Feature request: automatically generated ids for headers


#72

I prefer this for legibilty and alignment. I think we should address classes and other attributes separately but your suggestion does allow for them neatly.


#73

That’s exactly why I recommended we drop this feature, but it didn’t seem to get noticed much and everyone kept on discussing it as though it’s a good idea to violate SRP for a one-size fits nobody approach to adding some [id] attributes.


#74

Then it makes sense to me to do it that way. I do however like the ability to specify IDs; if the {#myid} syntax is already familiar to people then I suggest we follow than convention too (I haven’t used it yet).

I agree that different sites may have different needs for automatically generated header IDs

For me, that rules out automatic IDs as part of Commonmark. I suggest any automatic ID generation is left to a processor.

leaving the assignment of IDs up to the implementation.

I worry that implementations would treat this so differently that it could cause headaches for users wishing to switch implementations.

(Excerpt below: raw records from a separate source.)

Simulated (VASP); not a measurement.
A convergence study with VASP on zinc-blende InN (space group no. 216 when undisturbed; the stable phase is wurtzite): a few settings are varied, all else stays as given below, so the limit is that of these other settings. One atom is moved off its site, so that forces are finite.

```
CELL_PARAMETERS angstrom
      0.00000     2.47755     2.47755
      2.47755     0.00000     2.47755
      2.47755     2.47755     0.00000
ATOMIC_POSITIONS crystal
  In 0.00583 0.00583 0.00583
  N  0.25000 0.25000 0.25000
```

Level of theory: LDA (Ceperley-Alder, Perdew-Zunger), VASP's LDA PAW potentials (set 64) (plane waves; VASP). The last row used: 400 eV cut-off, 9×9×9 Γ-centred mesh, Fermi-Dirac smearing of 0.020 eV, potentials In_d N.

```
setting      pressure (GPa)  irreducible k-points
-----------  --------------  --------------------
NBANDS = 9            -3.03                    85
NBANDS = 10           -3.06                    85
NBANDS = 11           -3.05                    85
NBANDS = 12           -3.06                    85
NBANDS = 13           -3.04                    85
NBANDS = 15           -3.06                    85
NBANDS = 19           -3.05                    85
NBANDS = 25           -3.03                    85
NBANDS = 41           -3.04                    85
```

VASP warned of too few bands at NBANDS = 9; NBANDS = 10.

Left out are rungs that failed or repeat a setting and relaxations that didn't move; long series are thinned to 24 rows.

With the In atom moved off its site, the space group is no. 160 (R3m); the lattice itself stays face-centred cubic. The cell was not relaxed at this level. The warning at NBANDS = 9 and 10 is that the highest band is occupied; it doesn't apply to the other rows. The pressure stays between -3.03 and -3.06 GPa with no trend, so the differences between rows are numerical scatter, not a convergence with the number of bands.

After more consideration, I prefer that Commonmark not automatically generate IDs but implicit IDs are implemented likely following the existing convention {#myid} although I do wonder if those curly braces can be dropped :slightly_smiling:


#75

The syntax with curly braces may have one advantage in that it can be applied to all kinds of blocks and even inline markup. Like all explicit metadata it makes the input source code, which, in the case of Markdown/Commonmark, is always also the simplest form of output, less readable. IOW, it’s against the spirit.

The “prefixed line suffixes” variant I introduced could work well for headings (both ATX and Setext) and fenced blocks as well as thematic breaks, but needs further work for other types:

With optional line suffix / terminator

1. Enumerated list item . #ID
* Bullet list item * .class
> Quotation < "title"

Without optional line suffix / terminator

1. Enumerated list item #ID
* Bullet list item .class
> Quotation "title"

I’d expect #ID and .class to work surprisingly well, except that the former may clash with hashtags, but the title syntax derived from links is just asking for trouble. You could still add optional curly braces for ambiguous cases, of course.


#76

The use of square brackets is quite common. I can see the [My first section] syntax creating links in Markdown documents where a link was not intended by the author. Unless you meant the reference in reference style links only? e.g. [Click/tap this text to visit my first section][My first section]. I can’t think of any strong objections to this latter syntax. But…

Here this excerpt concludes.